As part of Peril’s coverage of the Chinese Writers Festival, we are reviewing some of the work by guest writers hosted at the festival. First up in the series, language teacher and translator Xia Cui reflects on the some poetry of Ouyang Yu.
Ouyang Yu is a prolific and accomplished poet, critic, translator, editor and novelist. His literary creations have won him multiple grants and awards of prestige, his poems consecutively included in the best Australian poetry collection.
I, on the other hand, don’t read much poetry and somehow had the idea that its grace and subtlety might be well beyond my grasp. Hence I was understandably nervous when asked to review some of his works as part of the Chinese Writers Festival taking place on the 28th of August.
Such concerns quickly went away as I sat down to read Ouyang Yu’s poems and gladly find them frank and accessible. The feelings revealed between the lines are familiar and resonating, as I too am a Chinese living in Australia who, at times, translates and writes, though far less experienced and skilled.

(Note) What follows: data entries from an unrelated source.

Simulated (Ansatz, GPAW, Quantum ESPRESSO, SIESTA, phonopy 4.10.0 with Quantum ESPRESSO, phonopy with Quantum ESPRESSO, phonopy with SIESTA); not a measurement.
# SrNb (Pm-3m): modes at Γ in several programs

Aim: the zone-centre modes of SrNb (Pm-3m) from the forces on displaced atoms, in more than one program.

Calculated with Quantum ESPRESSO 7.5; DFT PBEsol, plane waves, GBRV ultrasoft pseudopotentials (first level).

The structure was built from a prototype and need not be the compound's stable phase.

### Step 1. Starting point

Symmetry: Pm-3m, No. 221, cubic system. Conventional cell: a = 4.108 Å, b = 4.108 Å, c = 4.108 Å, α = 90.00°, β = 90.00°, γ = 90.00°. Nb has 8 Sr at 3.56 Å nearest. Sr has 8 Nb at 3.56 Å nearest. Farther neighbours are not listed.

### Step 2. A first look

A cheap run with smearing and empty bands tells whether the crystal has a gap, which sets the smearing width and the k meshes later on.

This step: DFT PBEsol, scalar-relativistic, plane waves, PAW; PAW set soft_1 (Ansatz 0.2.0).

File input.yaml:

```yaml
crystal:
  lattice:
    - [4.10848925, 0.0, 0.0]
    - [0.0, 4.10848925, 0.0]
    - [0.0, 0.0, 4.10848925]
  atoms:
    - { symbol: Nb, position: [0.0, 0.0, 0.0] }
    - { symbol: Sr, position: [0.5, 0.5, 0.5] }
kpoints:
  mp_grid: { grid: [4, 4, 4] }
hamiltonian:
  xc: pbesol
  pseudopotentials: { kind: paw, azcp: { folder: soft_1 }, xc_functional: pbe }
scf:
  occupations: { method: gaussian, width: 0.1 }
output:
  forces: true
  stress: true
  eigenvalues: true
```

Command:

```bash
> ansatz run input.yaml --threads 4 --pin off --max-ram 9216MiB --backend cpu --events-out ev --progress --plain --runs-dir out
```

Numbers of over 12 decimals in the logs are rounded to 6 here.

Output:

Often raw and alive, Ouyang Yu’s poems are free flowing and the styles of these are unpredictable.
Some are witty:
“15. Sky, an umbrella, but leaks.”[1]
Some are honest, and slightly brutal:
“8. Love you, she said, years ago.”[2]
“38. Lied together, fucked together, parted forever.”[3]
Some are delicately poetic, like The Tree.
Occasionally, he might be bored, or perhaps is trying to be smart:
6-word stories are longer than five.
Yet there are also those that are unexpectedly heavy (Someone), and loaded with complex emotions (Moon over Melbourne).
Ouyang Yu apparently finds poetry in everything, and anything: a misread of book title (A happy misreading), a typo, seeing a breast feeding woman on the street (So nice), the translation of a commercial document full of technical terms (Flowers), his own fetish of the –ish suffix (Fetish), and his creative play with the Chinese and English language.
Being bilingual and an experienced translator gives Ouyang Yu an edge in his literary creations. In his eyes, direct translation itself is poetry. Seeing this happen, I couldn’t agree more.
For example, his poem, China, consists entirely of the direct translation of selected names of river in China. It reads not only smooth and poetic, but also renders native speakers of Chinese, like myself, a new perspective to re-appreciate the poetic-ness of our mother tongue which we so often take for granted. Indeed, as Ouyang Yu writes:
Nothing can be more pleasurably creative when writing, reading and translating happen across the board, and across the genres. [4]
In Ouyang Yu’s works, I see a poet who dances with ease within and between Chinese and English. His authority and ownership of both the languages is impressive. Whichever language he writes in, he owns, exploits fully his bilingual advantage, does whatever he feels like to his creative satisfaction, and apparently has great fun while doing so.
Along with reading Ouyang Yu’s poems comes another pleasant find, his views on writing: “write anywhere and anyhow”.[5] Indeed, he can write more than 45 poems over just two weeks, and when questioned on the perfection of these, Ouyang Yu’s response is a gift card quote: “If you keep refining shit, would it become non-shit?”[6] So instead it is, as Ouyang Yu says beautifully:
To capture the spirit of the moment, like a falling star, like a flying butterfly, like a passing whim, a poet has to be constantly on the alert. [7]
While I’m a little offended by the shit-refining part, as that’s basically what I do all the time, his idea of perseverance holds true to any of us who write to create and hence at the mercy of inspiration that arrives and leaves as it wishes. To best our chance of catching it next time inspiration pops by, let’s write anywhere, and anyhow!
Then, last but not least, and quite unexpectedly, I was thrilled to find something from Ouyang Yu that I could perhaps borrow and use straightaway, his outlook on self-identity, or to be more precise, his response to the various versions of identity applied on him: “After a while, though, seeing that people continue to apply whatever terms they’d like to when describing me, I have given up on feeling uncomfortable but just let things go as each makes sense on its own, capturing only part of the whole thing identity-wise.”[8]
Similar to him, I too changed passports; feeling the need to justify this choice at times can be slightly annoying, and I’m yet to come up with a response that I could comfortably pull out when I need to. Reading Ouyang Yu’s response expressing a thought similar to mine but with non-confrontational confidence makes me feel less anxious, and perhaps even empowered. Before I come up with my own, I may just borrow his.
So here I am on a wintery weekend of Melbourne, discovering the grace of poetry expressed with passion and genuineness, and more.
[1] Ouyang Yu, Short Short Stories , in Peril Magazine 22(2015).
[2] ibid.
[3] ibid.
[4] Ouyang Yu, Ways of Writing, Reading and Translating: Genre-Crossing in the 21st Century, in Peril Magazine 14(2012).
[5] ibid.
[6] ibid.
[7] ibid.
[8] Ouyang Yu, Rotten, in Peril Magazine 15(2013).